Companies / organizations / team members go rogue sometimes. We've seen this even recently with e.g. kicad, freenode, the timezone database, etc.

Just because you trust the source doesn't mean you should trust all of the scripts they tell you to run. Even if it's a good-faith script, you have no idea if it's making assumptions about your system that are not true and opening you up to sidechannel attacks and the like.

Curl to a file first, inspect the script, consider it within the context of your own system, then run it if you deem it's safe.

> Curl to a file first, inspect the script, consider it within the context of your own system, then run it if you deem it's safe.

But you can still do that if you want? It is not like this is a hidden executable or something.

Sure, but as OP put it, "Normalize better security practices!".
Here's some discussion about that. But to put it simply, security is done in layers. Checking something simple like a script before running it is relatively easy and can catch low-effort malicious attempts. Sure, it won't protect against an advanced persistent threat doing a supply chain attack, but you're probably much more likely to be hit with low effort attacks that could be avoided by just not being careless.

https://news.ycombinator.com/item?id=17636032

> If you don't trust the origin, it's not like saving to a temporary file first is going to help you.

Huh? The whole point is to review the the code before you run it.

If it seems like many people _don't_, well frankly, that's their problem.

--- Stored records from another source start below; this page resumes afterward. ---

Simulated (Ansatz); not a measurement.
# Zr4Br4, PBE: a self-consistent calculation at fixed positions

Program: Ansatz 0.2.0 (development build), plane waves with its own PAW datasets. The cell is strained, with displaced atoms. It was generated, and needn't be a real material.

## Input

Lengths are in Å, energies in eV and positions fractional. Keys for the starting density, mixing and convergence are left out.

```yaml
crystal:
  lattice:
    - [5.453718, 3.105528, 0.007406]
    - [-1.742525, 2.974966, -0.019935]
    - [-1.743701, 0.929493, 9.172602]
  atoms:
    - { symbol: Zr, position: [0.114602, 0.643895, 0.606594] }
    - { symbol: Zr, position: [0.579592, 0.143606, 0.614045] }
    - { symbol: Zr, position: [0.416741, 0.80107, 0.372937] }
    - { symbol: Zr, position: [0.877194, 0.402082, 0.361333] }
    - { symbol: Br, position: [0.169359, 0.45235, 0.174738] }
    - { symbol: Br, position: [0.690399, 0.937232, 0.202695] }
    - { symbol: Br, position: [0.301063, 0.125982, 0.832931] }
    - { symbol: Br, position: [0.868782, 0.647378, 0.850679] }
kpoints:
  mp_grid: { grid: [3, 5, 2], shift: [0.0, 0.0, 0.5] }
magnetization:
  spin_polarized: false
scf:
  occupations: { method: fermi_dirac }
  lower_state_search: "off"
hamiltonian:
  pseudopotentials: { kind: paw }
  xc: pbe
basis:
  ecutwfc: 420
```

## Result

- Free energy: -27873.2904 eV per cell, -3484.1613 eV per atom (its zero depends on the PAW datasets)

Encouraging bad practise is not the right direction.

At minimum you could download software that is at least signed by someone you trust. Rather than streaming arbitrary commands from a source that the extent of the authentication is that their CDN's TLS certs matches their domain.
Saving to a file first means you can at least run it in a test environment first, then be confident you’re running the same thing when moving into production.